Some questions about the Michigan's "Lake Breeze Zone":
* What exactly is it? Does it have to do with an onshore breeze from Lake Michigan?
* How does it work as a boundary?
* How far inland does it extend?
* Does it oscillate back and forth like a dryline?
* Does the east side of Michigan also experience it?
* Is it always a consideration, or is it sometimes stronger, sometimes weaker, and sometimes non-existent?
* Is it seasonal--i.e. nonexistent in winter?
* I've never heard of the Lake Breeze Zone mentioned except in Michigan forecasts. Seems like other Great Lakes states would experience such a phenomenon. Do they?
The Chicago area experiences lake cooling rather frequently in the spring and summer, and maybe our climate can help answer your question.
Note: the lake breeze I'm talking is that generated by the lake itself, not necessarily the effect of synoptic-scale wind patterns blowing lake air around. It generally comes about when surface temperatures over land exceed the lake temperature by about 10 F and surface winds are under about 10 mph. (A converse effect on calm winter days is certainly possible, but I know little about offshore weather during the winter. It may give an extra kick to lake storms along the southern shore of the lake...)
In early spring, the lake breeze is often attended by haze or fog. I've seen clouds of fog blow in off the lake in Chicago and climb over steel facilities in Gary. It's actually quite impressive to watch.
Later in the spring, the lake temperature is rising through the 40s and 50s. In regimes of warm air and light winds, the lake breeze forms in the early afternoon (usually) and can proceed 20-40 miles inland without synoptic support.
Under the lake airmass, I think convection is repressed by two mechanisms. A shallow pool of cool, relatively dry air cuts it off at low levels while, in areas where the lake breeze is divergent like NW Indiana and the south suburbs of Chicago, air sinks and clobbers the convection from above.
At the boundary between lake and Gulf air in Indiana and Illinois, typically winds off the lake run into light yet prevailing west or southwest winds. The air has nowhere to go but up, so convection is favored (but not certain!). Of course, if the lake airmass is marching inland, any convection its inland boundary triggers gets cut off. My guess would be that the boundary between lake and Gulf air in Michigan would not be so sharply drawn on many days as it is on the western shore, if only because winds tend to flow from a westerly direction anyway.
The parts of IL and IN affected by lake breezes vary with the temperature of the lake, the temperature of the surrounding air and near-surface winds generated by synoptic (large scale) systems. That is, the lake breeze travels inland different distances on those days it does develop. And instead of oscillating back and forth, I get the impression that the boundary collapses when temperatures fall at night -- usually inland temperatures fall below the lake temperature every calm night.
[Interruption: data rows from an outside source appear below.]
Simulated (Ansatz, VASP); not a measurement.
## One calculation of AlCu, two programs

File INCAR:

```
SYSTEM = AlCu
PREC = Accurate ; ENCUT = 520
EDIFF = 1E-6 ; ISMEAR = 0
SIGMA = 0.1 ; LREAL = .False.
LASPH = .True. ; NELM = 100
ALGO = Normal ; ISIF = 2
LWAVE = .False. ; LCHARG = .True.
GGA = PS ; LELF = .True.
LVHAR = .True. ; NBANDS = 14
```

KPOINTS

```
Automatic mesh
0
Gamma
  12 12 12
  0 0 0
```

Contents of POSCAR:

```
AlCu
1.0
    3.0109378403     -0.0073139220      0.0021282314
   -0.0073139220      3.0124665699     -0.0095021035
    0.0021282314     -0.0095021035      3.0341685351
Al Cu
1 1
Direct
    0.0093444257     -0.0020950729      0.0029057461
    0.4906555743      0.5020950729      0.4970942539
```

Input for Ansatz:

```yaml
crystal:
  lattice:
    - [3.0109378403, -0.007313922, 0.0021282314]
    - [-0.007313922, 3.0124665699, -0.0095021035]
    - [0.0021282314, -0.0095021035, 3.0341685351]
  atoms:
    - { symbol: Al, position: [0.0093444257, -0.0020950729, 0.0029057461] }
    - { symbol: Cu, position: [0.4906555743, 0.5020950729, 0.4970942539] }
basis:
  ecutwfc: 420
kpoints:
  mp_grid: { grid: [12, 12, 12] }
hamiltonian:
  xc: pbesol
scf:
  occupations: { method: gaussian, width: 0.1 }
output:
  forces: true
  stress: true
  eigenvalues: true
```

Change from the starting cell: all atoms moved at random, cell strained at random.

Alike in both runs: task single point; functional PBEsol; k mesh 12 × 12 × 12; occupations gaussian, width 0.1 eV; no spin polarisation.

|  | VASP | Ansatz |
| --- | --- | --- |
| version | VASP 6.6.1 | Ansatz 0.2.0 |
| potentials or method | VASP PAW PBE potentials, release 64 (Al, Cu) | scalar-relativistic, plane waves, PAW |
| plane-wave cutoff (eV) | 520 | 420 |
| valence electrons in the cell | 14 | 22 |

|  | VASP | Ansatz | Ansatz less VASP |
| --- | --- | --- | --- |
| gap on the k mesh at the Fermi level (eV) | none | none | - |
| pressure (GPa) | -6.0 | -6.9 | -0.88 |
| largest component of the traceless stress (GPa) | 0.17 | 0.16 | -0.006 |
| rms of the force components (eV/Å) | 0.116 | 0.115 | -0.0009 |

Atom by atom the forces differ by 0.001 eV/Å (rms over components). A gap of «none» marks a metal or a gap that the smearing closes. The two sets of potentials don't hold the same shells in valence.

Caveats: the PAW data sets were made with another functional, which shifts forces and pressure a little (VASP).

Lake Michigan does mess with the weather in fall and winter as well, but usually as part of a larger synoptic situation. Lake effect snows in winter and lake-effect showers in September are the most prominent of such effects, though others have been observed. Occasionally though, mesoscale systems that look like toy hurricanes develop over the lake; they are far weaker than any tropical system.